- Kingland Platform
Through the years, Kingland has continued its 'all-in' approach when it comes to security measures. We're revealing why we choose to encrypt everything when it comes to protecting our data for ourselves - and for our clients within their solutions - from potential threats.
It can be scary out there for security teams. According to a report from IBM, the average cost of a data breach has risen to $3.92 million. Couple this with the scrutiny of audits, industry expectations, and internal requirements and you can understand the attention to detail we and others must have when protecting our clients' turf.
Think about encryption as a way to protect your house. We'll delve into physical security for a moment here. You can choose to put a fence around your property and as long as no one gets through or around the fence, you could choose to leave everything inside the fence unlocked. Of course, there are people who could get through the fence so you may want to - at a minimum - lock the exterior doors. You're still left with the question of putting the same level of locking mechanisms on all your internal doors, but you may choose to leave it be since it's inside. You're making this decision based off your risk position.
While less than 50% of organizations implement an enterprise encryption strategy, at Kingland, our default approach is to encrypt everything to keep data as secure as possible. Each workstation is encrypted. The information on hard drives is encrypted. Even if an employee attaches an outside source to their workstation, it's immediately encrypted. You can't access specific areas of our buildings without the proper key. A benefit to encrypting everything is that you have several layers of security blanketing your information which makes it that much harder for bad actors to gain access. This same approach is taken with client solutions. For example, we provide direct, secure integration with a client's data systems.
Augmenting Security with the Cloud
Our use of cloud technologies enables our robust encryption mechanisms. Through the help of cloud technologies we can encrypt data at rest and in transit. We understand that data can be exposed in either state, which can leave a company vulnerable to bad actors. We encrypt data on-premise prior to sending data to the cloud. Security Information and Event Management software helps us aggregate and analyze activity from network devices, servers and more to discover trends, identify threats and receive alerts.

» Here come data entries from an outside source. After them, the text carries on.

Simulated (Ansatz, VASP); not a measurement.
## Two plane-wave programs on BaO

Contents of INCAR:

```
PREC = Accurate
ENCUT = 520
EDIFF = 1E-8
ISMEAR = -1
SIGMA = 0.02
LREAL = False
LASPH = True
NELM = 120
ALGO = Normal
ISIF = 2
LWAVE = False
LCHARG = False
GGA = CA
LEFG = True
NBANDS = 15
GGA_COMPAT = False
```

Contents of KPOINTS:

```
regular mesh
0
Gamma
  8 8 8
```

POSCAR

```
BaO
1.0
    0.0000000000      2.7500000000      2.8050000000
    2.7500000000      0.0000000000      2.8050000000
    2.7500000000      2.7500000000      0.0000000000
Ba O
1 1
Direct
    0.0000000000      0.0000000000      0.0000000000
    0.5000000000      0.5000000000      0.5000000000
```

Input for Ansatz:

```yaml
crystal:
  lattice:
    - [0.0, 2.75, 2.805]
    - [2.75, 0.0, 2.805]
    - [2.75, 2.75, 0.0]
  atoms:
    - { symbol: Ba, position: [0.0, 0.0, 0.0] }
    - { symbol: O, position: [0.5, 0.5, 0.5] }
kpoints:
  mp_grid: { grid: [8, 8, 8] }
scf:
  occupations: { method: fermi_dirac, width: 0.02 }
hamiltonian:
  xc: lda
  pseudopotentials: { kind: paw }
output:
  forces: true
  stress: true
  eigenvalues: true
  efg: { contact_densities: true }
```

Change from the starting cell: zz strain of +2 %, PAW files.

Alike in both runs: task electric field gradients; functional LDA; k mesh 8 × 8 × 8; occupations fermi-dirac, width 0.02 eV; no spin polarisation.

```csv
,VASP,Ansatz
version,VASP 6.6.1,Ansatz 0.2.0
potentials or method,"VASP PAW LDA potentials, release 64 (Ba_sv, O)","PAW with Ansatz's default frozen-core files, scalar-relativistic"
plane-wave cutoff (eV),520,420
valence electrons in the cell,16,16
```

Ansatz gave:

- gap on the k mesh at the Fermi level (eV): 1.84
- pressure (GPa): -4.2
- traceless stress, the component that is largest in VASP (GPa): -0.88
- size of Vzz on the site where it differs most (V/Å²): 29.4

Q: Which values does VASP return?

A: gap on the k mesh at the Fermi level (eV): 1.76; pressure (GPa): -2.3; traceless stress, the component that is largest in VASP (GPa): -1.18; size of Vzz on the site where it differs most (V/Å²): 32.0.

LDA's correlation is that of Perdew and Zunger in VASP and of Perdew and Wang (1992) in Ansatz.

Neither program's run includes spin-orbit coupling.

Transport Layer Security (TLS) and Secure Socket Layer (SSL) are two methods we use to help us communicate securely over our network. Creative work goes into ensuring seamless communication inside and outside of the enterprise among servers, microservices, applications and more.
Encrypting it All or Just Enough
Usually, organizations that choose not to encrypt everything believe their defense - up to a certain point - is safe enough that nothing past a specific point would cause a material impact to the organization. For example, let's let this Computerworld excerpt explain the risk position banks take with the use of ATM cards.
"An easy way to see how this is applied is to think about the PIN on your ATM card. Most banks have simple policies for ATM cards: You have a four-digit PIN; there is a limit on how much cash can be taken out of the account every day, say $500; and there is a policy that says after three wrong PIN attempts, the ATM annoyingly eats your card, usually on Friday afternoon just before you leave for that weekend in Vegas.
Now, assume the card is lost, and someone is attempting to get money from it illicitly. The chances of guessing the PIN correctly with no extra information (you didn't write the PIN on the back of the card, right?) are 1 in 10,000 for one try, or about 1 in 3,333 for the three tries you get. The hazard is $500, so the risk is about 15 cents. In other words, the bank can be pretty confident that over many thousands of depositors and ATM cards, the cost of this kind of fraud per card is about 15 cents each."
Again, this is about each organization's risk position. What's the percent chance a bad actor will get through my security door and how will that impact my organization?
Slowing Down Bad Actors
Another safety concept here regarding encryption is about slowing down the bad actors. Encryption can allow you to set up several obstacles with the hope that bad actors look elsewhere, give up, or the obstacles buy enough time for you to respond and mitigate the breach.
Getting to an encrypt everything state is really about making the commitment and investing the time and effort. While we have talented and creative people at Kingland, many times it's about accepting the cost for the end result. In our case, it's about the benefit of rigorous security practices which lower security risks that could impact how our clients work in their data-intensive and highly regulated industries.